This guide walks through the complete reply workflow, from decoding the notice to filing evidence, requesting a hearing and, if necessary, appealing a final refusal, so that applicants can protect their rights without missing a single deadline.
If you have just received a MyIPO provisional refusal, follow these steps immediately:
The rest of this article unpacks each step with the exact forms, fee codes, evidence checklists and escalation routes you need.
A provisional refusal is a formal notice from a MyIPO examiner indicating that, based on an initial examination, the trademark application does not currently meet the requirements for registration. Crucially, it is not a final decision, it is an invitation to respond. The provisional refusal meaning under Malaysian practice is that the Registrar has identified one or more objections and is giving the applicant an opportunity to overcome them before the application is either accepted or finally refused.
These terms are sometimes used interchangeably, but they represent distinct procedural stages. An office action is the broader, internationally recognised term for any official communication raising objections, in Malaysia, the equivalent is the provisional refusal notice. A final refusal occurs only after the applicant has either failed to reply, or has replied but the Registrar remains unsatisfied. For applicants wondering how to respond to a trademark office action in Malaysia, the answer is to treat the provisional refusal as the office action and reply within the prescribed window.
The power to provisionally refuse an application stems from the examination provisions of the Trade Marks Act 2019, which authorises the Registrar to raise objections on absolute grounds (Section 23), relative grounds (Section 24) and formality grounds. MyIPO’s Manual of Trade Marks Law and Practice (Amendment 2025) sets out the practical procedures examiners follow and the forms applicants must use when replying.
| Term | What It Means | Immediate Consequence |
|---|---|---|
| Provisional Refusal | Examiner objects on one or more substantive grounds (absolute or relative) but the decision is not yet final. | Applicant must file a reply within two months or risk deemed withdrawal. |
| Total Provisional Refusal | All goods/services in the application are objected to, none would proceed to acceptance without a successful reply. | The entire application is at stake; comprehensive reply or amendment required. |
| Formality Objection | The application contains deficiencies in form, documentation or classification (not necessarily substantive merit issues). | Applicant must correct the deficiency (e.g., re-classify goods, supply missing documents) within the prescribed period. |
The moment a provisional refusal arrives, you face a critical compliance decision: how to reply, what form to use, and whether to request additional time or grounds of decision. The choices you make in the first days after receipt can determine whether your mark survives.

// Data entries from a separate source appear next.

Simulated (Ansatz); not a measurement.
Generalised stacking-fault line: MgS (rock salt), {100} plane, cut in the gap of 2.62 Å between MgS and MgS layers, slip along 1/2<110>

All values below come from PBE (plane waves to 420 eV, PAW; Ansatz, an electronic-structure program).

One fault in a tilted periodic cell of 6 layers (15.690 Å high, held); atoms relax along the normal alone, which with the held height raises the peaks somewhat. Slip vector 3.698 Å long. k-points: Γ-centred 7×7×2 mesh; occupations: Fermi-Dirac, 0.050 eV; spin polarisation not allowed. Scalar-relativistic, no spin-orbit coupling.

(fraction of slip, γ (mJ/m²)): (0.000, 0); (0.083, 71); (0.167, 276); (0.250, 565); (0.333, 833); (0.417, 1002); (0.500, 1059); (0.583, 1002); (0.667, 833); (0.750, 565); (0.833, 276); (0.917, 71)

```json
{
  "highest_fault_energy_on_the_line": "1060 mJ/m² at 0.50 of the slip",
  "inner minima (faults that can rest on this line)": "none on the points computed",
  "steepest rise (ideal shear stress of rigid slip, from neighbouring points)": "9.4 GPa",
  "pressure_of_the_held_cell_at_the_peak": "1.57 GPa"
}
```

Under the MyIPO Manual of Trade Marks Law and Practice (Amendment 2025), an applicant has two months from the date of the provisional refusal notice to file a reply. The clock begins on the date printed on the notice, not the date you physically receive it. For electronic filings through MyIPO eServices, the system timestamp serves as proof of submission date.
Example calculation: If a provisional refusal is dated 10 March 2026, the deadline to file a reply is 10 May 2026. If that date falls on a weekend or public holiday, industry observers expect the next working day to apply, consistent with general Malaysian legal practice, but applicants should not rely on this assumption and should aim to file at least several business days early.
Failing to respond within the two-month window can result in the application being treated as withdrawn, with no automatic right to reinstate. This makes calendaring the deadline a non-negotiable first step.
If you need additional time, an extension request should be filed before the two-month deadline expires. MyIPO’s Guidelines of Trademarks 2019 (VA1-2024) set out the applicable fee codes: TMC2 and TMC3 cover various fee categories related to examination and post-examination requests. The form TMR7 is used when a registered trademark agent files on behalf of the applicant.
Where the provisional refusal does not set out full reasons, the applicant may request the grounds of decision from the Registrar. This request should be made within the same two-month window. Receiving detailed grounds allows you to tailor your reply precisely to the examiner’s concerns.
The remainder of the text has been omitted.